How many of you reading this are still doing the original job you were trained to do? Many of you will have changed jobs or career path, or perhaps you will have become self-employed either through choice or circumstances. I’ll bet many of the tools and equipment used in your daily roles weren’t even invented when you were at school so how on earth could your teachers and parents prepare you for a workplace environment that didn’t exist at the time! In this millennium everybody is encouraged to go for and expects to get their dream job; but what if that job role or even the organisation that holds that job isn’t in existence as yet? Sometimes it’s important to recognise other opportunities and pathways, as there are bills that need to be paid, and the dream job might not yet be on the horizon… But how do we open ourselves up to these learning opportunities? (More about that later).
Why it’s important to recognise learning opportunities
We are consistently being told that robots will replace many of the jobs we do now and that we must adapt to these changes. Personally, I wonder about the imminence of this, not every business will be able to afford a robot to replace the tasks that humans have been doing for generations.
I am consistently grateful to the men and women whose work it is to tend our streets, collect our rubbish, and provide infrastructure services (water, sewerage disposal, and power). However, all too often, these roles are not praised or promoted as aspiring career choices. It strikes me as likely that these types of roles may well be among the first to be replaced with artificially intelligent devices. If you work in these fields, and that’s the only background you know this could be a scary thought, and that’s why it’s important to be open to new learning opportunities.
In the face of adversity
In the 1980s the car assembly plant my father worked in closed down, and many multigenerational families were made redundant overnight. This was in a community that didn’t have many other opportunities at the time, and yet it survived and people have moved on.
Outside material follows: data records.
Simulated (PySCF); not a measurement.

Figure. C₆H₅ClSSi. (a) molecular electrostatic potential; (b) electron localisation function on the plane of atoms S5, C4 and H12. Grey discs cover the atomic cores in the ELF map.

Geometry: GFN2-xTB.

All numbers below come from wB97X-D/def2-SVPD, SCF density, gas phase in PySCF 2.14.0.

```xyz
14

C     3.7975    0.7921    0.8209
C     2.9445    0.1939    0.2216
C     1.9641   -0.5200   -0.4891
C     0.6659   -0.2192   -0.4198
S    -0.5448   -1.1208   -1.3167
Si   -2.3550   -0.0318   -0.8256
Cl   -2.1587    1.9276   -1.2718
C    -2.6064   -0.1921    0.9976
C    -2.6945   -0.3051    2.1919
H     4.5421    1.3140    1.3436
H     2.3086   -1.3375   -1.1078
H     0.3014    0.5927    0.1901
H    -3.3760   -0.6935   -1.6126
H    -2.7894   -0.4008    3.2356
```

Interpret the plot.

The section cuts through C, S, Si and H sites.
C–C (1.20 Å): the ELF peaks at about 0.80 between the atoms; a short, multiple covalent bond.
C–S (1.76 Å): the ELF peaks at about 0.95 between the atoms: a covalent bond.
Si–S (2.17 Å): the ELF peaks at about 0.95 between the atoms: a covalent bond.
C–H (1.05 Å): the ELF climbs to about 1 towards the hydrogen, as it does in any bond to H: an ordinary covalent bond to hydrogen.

Of course, any empathetic person is concerned over the demise of jobs and will question what is likely to happen to these blue-collar workers. But, is it viable to encourage them all to start a new business when they have never been in business before or to go into a brand new industry which is completely foreign to them? Or is it better to look for learning opportunities where existing skills can be transferred or built upon?
The path to our destination is not always a straight one
If you have had a straight career path or your job choices have led you in a consistent direction, you are unique.
It is only in hindsight that I look back at my own working life and see a pattern. When I was experiencing it, it did not feel like I was building a career, more like a series of choices and jobs which weren’t connected or leading anywhere. The one consistency that stands out in hindsight was that I kept saying “yes” to opportunities. I saw every job and some other non-paid roles as an opportunity to learn. I still put actions into place that I learned in a car factory, a rest home, or while researching my Master’s.
Opening up to learning opportunities
I mentor many people who are starting out in the workforce, returning to the workforce, or have decided to change jobs. My observation with all of these people is that they often forget to document all the informal learning opportunities they have had. Sometimes we don’t have the ability to express what was done in a voluntary role into workforce language. Nevertheless, they are still transferrable skills. We should celebrate all the life skills, experiences and survival tactics we learn as we journey in the Ph.D. of life.
Opportunities to learn are all around us, but they don’t always come with a formal certification. Just be open to them.
Three tips to help you find more learning opportunities today
- Join a business networking group where you know that guest speakers regularly present, the new things you learn as these people share their expertise will broaden your knowledge base.
- Get involved in a community event, charity organisation or sports team to learn new practical skills.
- Volunteer to take on some extracurricular research work in your current job. While it may be unpaid initially, it can certainly help to broaden your future horizons.